The only way we can stop this is to shout it loud and clear BEFORE the election. Let everyone you know in the state of Colorado, Wyoming, Utah that their future could mean the choice of water or oil, if it uses the amount that is required to produce. Oil is a disgusting and dirty industry. It's IN the earth for a reason, that's where it belongs! If Mother Earth wanted the oil to be on the surface, it would be. Could it be that the earth is warming from the inside because the insulation and the glue (oil) from the fire of the inner earth are no longer there because we have extracted it? Could this be a reason for the numerous earthquakes, where plates are shifting? We have been extracting this gue for 100+ years. Don't you think that at some point it would have an effect on the outer earth? We should be suing the Bush Administration for ALL the disastrous things his presidency has produced and then put him in jail where he belongs. We must make every effort to make sure McSame does not get in. I am afraid they will try and steal the election again. There are more Democrats than Republicans overall. 3-1. And MANY more have left the Republican party. Statistically they should not win, but they may corrupt the machines. If McCain wins this would be how.
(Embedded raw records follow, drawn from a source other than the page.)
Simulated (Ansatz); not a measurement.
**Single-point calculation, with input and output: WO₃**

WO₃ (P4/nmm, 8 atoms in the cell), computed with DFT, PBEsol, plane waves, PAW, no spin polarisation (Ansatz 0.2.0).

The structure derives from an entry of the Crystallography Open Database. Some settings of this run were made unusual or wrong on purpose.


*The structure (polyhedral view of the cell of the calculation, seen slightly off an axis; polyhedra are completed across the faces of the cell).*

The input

it's the system, sisters and brothers!

one the one hand it's extremely complicated, deep, unfamiliar, disturbing: http://www.zeitgeistmovie.com/main.htm , http://www.zen-occidental.net/articles1/loy4.html

on the other it's extremely simple:

1. look at your children
2. imagine someone is messing with them and
3. imagine/know that you are able, powerful to do something about it
4. feel the love, commitment, focus, drive to serve their interest
5. the powers that be have no chance to stop people endowned with 4

6. know that your child lives on this planet with all other children, of all species and that all parents love them
7. educate yourself to see how your child and all children are being screwed by the usual suspects

8. publicly, collectively demand a reversal of the burden of proof, as to why things that serve our children can' be financed, supported, endorsed, shown on prime time
9. start with some potent, worthy, affordable, doable, green collar jobs generating, sustainable, planet benign, dependency decreasing ways to pursue:
- http://213.133.109.5/wb/pages/konferenz/wirtschaft/10000-solar-gigawatts...
- http://transitionculture.org/
- http://solveclimate.com/blog/20080724/former-intel-chief-america-convert...

What stops this; what stops us?
Is it that complicated?

Emil Möller
Netherlands

Great Links

Mr. Moller - the links to the "deep, unfamiliar and disturbing" are quite useful. I intend to watch the film in entirety. It strikes me that when people ask what can I do (to help solve climate change), instead of proposing changing light bulbs or some other external action, exploration of a more fundamental internal effort might be more useful. Or actually, perhaps both.

Scary.

I always like your writing, David, but this one is spine chilling.

Given Obama's consistent clean energy Senate vote history, (he voted the same way as Barbara Boxer on clean energy every time), while McCain's votes were the same as Inhofes on 42 of 44 Inhofe votes: (the other two, it was Inhofe, yes- Inhofe! who crossed the aisle twice to vote with Boxer - once to stop wind NIMBYs, and the other time on the 2005 clean and dirty energy bill that both Obama and Boxer voted yes on - for the clean part). --so given Obama's voting, I doubt he would suddenly turn around and start pushing tar sands/oil shale.

But if we could get 8 more Democrats in the Senate, then we could pass "clean" clean energy bills with no shiny ornaments to attract fossil-fueled votes.

Executive Branch is Key

This oil shale game is now in the hands of the next President. Industry just needs leases from the Bureau of Land Management to proceed. They don't need sweeteners from Congress. The next president determines if and how leases get written for oil shale on federal lands from the controlling federal agency under executive branch control.

Oil Shale Means High Prices

You only forgot one thing in your otherwise fine article. Oil from shale is a very expensive process, and if the oil companies really want it so badly, it's because they expect the price of oil to rise. They haven't even considered shale a viable source until the prices for a barrel of oil soared.

Watch the price of oil. It will likely rise immediately after the election and remain high in my opinion. If McCain's elected, the price will rise dramatically, because the oil companies won't have to worry as much about competition driving down demand.

This is very bad news indeed. But I have faith that the American public and the competitors will continue the fight.

We're Already There

DOE's Office of Petroleum Reserves estimates that oil shale will provide a 15% rate of return "at sustained average world oil prices above $54 per barrel." That's if they extract the oil from surface retorting plants.

If they use the "in situ" process -- boiling the earth with giant electric coils -- extraction becomes economic above $35 a barrel.